Reverse Mortgage Facts
A reverse mortgage is a loan for senior homeowners that uses a home’s equity as collateral. The loan amount is a percentage of the property’s value determined by the age of the youngest homeowner, among other factors. The loan is typically not due until the last surviving homeowner moves out of the property or passes away. When that happens, the estate has about 6months to repay the balance or sell the home to pay off the balance. All of the remaining equity is then inherited by the estate. The estate is not personally liable if the home sells for less than the balance of the reverse mortgage.
To be eligible for an FHA insured reverse mortgage, all homeowners must be over the age of 62. The property must either be owned free and clear or have a mortgage balance that is no more than approximately 65% of the home’s value, that must be repaid at the time of closing.
Eligible home types
Most home types are eligible. Mobile homes must be built within the last 30 years, the land must be owned, it must be on a permanent foundation and it must be FHA approved.
Difference between a reverse mortgage and home equity loan
Generally a home equity loan, a second mortgage or a home equity line of credit all have much more strict requirements for income and credit worthiness. A reverse mortgage has credit score and generally no income requirements. Also, instead of making monthly payments, the homeowner will receive payments until the loan becomes due.
The amount that can be borrowed is determined by age, the current interest rate and the appraised value of the property. In general, the older the homeowner, the lower the interest rate. The more valuable the home, the higher the amount will be.
Outliving the reverse mortgage
A reverse mortgage cannot be outlived, so long as at least one homeowner lives in the home as the primary residence.
In the event of a death or if the home ceases to be the primary residence, the homeowner’s estate can choose to repay the reverse mortgage outright or put the home on the market to repay the reverse mortgage.

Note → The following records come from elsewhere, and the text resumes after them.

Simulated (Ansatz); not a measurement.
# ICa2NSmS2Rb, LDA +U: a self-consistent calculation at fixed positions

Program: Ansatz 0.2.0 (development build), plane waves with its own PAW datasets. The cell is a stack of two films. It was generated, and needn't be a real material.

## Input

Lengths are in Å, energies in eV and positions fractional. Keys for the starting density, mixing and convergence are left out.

If the equity in the home is worth more than the balance of the loan, the remaining equity automatically will go to the heirs. No other assets are affected by a reverse mortgage. If the sale of the home is not enough to pay off the reverse mortgage, the lender can file a claim with the FHA to cover the loss.
The amount that is available depends on three things: age, current interest rate and the value of the home.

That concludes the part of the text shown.